I used to use those custom modes all the time and found them awesome for when, for instance, you wanted to quickly switch from a landscape photographic set-up (small aperture, very low ISO, slow shutter speed etc) to a wildlife set-up (wide open aperture, automatic ISO, very quick shutter). To do the equivalent switch on the X-T4 involves several separate movements. I guess this ties into my earlier point about everything being much more deliberate on the Fuji and much more process-led and with less hand-holding. I can also see how it would be more difficult to implement with things like aperture rings on lenses.
In practice, taking photographs with the X-T4 is a lovely experience. I have found the auto-focus to be excellent. I set the auto-focus mode options to the button on the front of the camera so that I can quickly change between single point, zone and wide modes. I haven't made much use of the AF-C custom modes yet but I dare say I will in the months to come.
I like having the focus modes on the front of the camera too. It already feels second-nature to me to flick between single, continuous and manual focus modes. I've found I've been using manual focus a lot more, not because the autofocus is bad, but just that the whole photo process seems much more considered and it feels right to use the zoom function and the manual focus ring to ensure that the image is totally sharp where you want it to be.

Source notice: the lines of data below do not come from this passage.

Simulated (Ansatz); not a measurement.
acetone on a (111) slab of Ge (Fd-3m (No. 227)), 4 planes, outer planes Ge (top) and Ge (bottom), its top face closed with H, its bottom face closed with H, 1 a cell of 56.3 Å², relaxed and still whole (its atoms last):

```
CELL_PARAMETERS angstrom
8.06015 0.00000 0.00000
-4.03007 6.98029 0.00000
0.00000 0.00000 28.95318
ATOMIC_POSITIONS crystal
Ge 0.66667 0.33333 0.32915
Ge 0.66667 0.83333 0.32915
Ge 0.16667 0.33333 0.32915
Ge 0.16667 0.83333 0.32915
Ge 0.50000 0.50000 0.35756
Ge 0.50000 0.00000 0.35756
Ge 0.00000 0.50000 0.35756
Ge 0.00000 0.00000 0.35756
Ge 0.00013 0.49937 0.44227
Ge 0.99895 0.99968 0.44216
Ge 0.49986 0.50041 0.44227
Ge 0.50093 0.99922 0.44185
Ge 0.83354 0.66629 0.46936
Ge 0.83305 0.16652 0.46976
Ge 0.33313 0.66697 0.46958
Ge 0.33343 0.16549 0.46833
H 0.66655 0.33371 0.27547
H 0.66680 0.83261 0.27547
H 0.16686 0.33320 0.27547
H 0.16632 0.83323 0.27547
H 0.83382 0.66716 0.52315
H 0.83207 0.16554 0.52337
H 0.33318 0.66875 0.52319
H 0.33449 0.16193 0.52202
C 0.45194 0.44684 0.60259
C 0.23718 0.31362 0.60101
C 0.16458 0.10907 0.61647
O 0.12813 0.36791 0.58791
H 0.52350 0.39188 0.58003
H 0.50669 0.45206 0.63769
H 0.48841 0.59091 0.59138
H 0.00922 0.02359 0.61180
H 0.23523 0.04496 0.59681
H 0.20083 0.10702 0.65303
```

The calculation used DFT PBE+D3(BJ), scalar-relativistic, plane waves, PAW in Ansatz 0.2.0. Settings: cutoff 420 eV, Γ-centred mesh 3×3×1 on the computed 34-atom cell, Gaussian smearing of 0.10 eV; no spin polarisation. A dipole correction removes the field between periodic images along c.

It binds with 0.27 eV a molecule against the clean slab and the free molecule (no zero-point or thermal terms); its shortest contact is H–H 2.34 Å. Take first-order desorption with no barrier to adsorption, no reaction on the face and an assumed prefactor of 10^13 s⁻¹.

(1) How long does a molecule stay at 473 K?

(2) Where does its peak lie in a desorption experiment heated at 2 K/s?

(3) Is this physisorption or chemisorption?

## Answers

The camera feels great in my hand. I love the grip and the feel of the metal enclosure. I'm pretty sure I won't bother getting the battery grip whereas that was one of the first things I craved on my Canon cameras. I ditched the Fuji camera strap for a Peak Design Slide, but all bundled camera straps are shit, so we won't hold that against them.
One of the problems I always had with my Canon cameras was the colour science. There always seemed to be something quite Fisher Price about those colours, something cartoon-like. It had nothing to do with colour saturation, but was baked right into all of the photos. In fact I grew to dislike the Canon colour science so much that I used to shoot as flat as possible in RAW mode and 99% of the time bracketed so I could use LR/Fusion to blend exposures and get the colours looking better.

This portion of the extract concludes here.